In 1987 someone was murdered with an axe. In 2000 a private investigator who had worked for the News of the World was jailed for seven years planting cocaine on someone to discredit them. In 2005 that PI was released and got a job at the News of the World again. In 2008 he was charged with the aforementioned axe murder 21 years previously, and then on Friday, 24 years later the trial collapsed with the Crown offering no evidence against him.
So where does Coulson fit into this? Well, he was Editor of the NotW between 2003 and 2007, so was "in charge" when some subordinates re-hired the PI when he came out of prison. This appears to be the first "charge" by the Guardian, although as yet that I can see they've not published any evidence that Coulson personally hired the guy, but the buck stops at the top right, and I'm sure that Alan Rusbridger would take wholesale responsibility should it turn out one of his low-level tea boys was employed after a prison sentence.
The second "strong link" to Coulson - as Mr Rusbridger puts it - seems to be about the collapsed trial on Friday. You see, it appears to be that Coulson, when editor in 2005 should have anticipated a collapsed murder trial six years later and blocked any attempt to re-hire a guy jailed for an incident unrelated to his work for the News of the World.
Called me old-fashioned, but I'd call that just a "mildly circumstantial" rather than "strong" link, but then I'm not a wholesale Murdoch hater and as such I am no doubt biased and can be therefore dismissed out of hand for not seeing the "truth" like others do.
Apparently though, there are "judgment" issues here.
There is the judgment of Coulson himself for (a) not being able to see into the future which clearly any normal person can do, and (b) allowing a scumbag jailed for a crime unrelated to his work for the newspaper to be paid under contract by the newspaper again. The perceptive might notice that the Guardian has had to do a quick doublethink switch at this point and forget all its progressive editorials in the past about offending and rehabilitation and go down the Daily Mail route of "once a nose picker always a nose picker" line.
The other judgment issue is, of course, David Cameron. You see, he shouldn't, apparently, have employed Coulson, because the Guardian wrote to him and told him that some years previously Coulson had been in charge of an newspaper that had allowed a scumbag jailed for a crime unrelated to his work for the newspaper to be paid under contract by the newspaper again. After all, only a progressive soft left-wing tosser would do that and the Guardian, being in full Daily Mail mode naturally finds such behaviour despicable.
What's more, the Guardian told him that this guy was up on a murder charge! Cameron should, it seems, have just cut Coulson loose immediately because clearly (a) the guy must be assumed to be guilty, (b) Coulson's tenuous link to him previously make him guilty of something horrible by association, and (c) that association will go upward and although it's some degree of separation Cameron will be guilty because of his association with a man who has an association with a guilty man.

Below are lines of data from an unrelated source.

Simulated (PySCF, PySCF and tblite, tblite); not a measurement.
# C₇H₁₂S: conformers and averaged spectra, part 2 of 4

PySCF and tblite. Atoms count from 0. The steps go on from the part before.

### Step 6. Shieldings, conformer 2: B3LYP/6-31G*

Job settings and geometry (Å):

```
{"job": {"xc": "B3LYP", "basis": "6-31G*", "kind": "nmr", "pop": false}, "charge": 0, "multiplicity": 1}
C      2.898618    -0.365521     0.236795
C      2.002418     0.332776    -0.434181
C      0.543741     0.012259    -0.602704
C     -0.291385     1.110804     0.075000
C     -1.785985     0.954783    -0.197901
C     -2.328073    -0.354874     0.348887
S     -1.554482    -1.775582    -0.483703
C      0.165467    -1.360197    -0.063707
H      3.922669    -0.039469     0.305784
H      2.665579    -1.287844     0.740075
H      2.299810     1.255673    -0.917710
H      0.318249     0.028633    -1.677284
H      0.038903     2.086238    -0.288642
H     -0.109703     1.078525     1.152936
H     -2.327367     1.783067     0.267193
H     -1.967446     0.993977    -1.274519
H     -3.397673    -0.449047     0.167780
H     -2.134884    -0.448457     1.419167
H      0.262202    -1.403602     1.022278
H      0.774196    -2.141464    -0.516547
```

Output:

Rusbridger must have been truly gutted when the trial collapsed. Not you understand because the vicious murder of a man in 1987 remains unsolved, but rather because it meant the angle couldn't be "Cameron is linked to Coulson, Coulson is linked to vicious murderer, Downing Street has blood on its hand". Instead what we've actually got is:
"Cameron is linked to Coulson, and Coulson is linked to a man acquitted of murder but who did do something unrelated but dodgy resulting in a prison sentence many years ago when Cameron was working for Carlton Communications, but the guy was re-hired by the paper Coulson was "in charge" of when Cameron was an MP, and Cameron was told about this five years later so this clearly calls into question Cameron's judgment at hiring Coulson in Downing Street."Certainly puts the complaints of many Guardian readers about the idiocy of Daily Mail "exposes" into context doesn't it?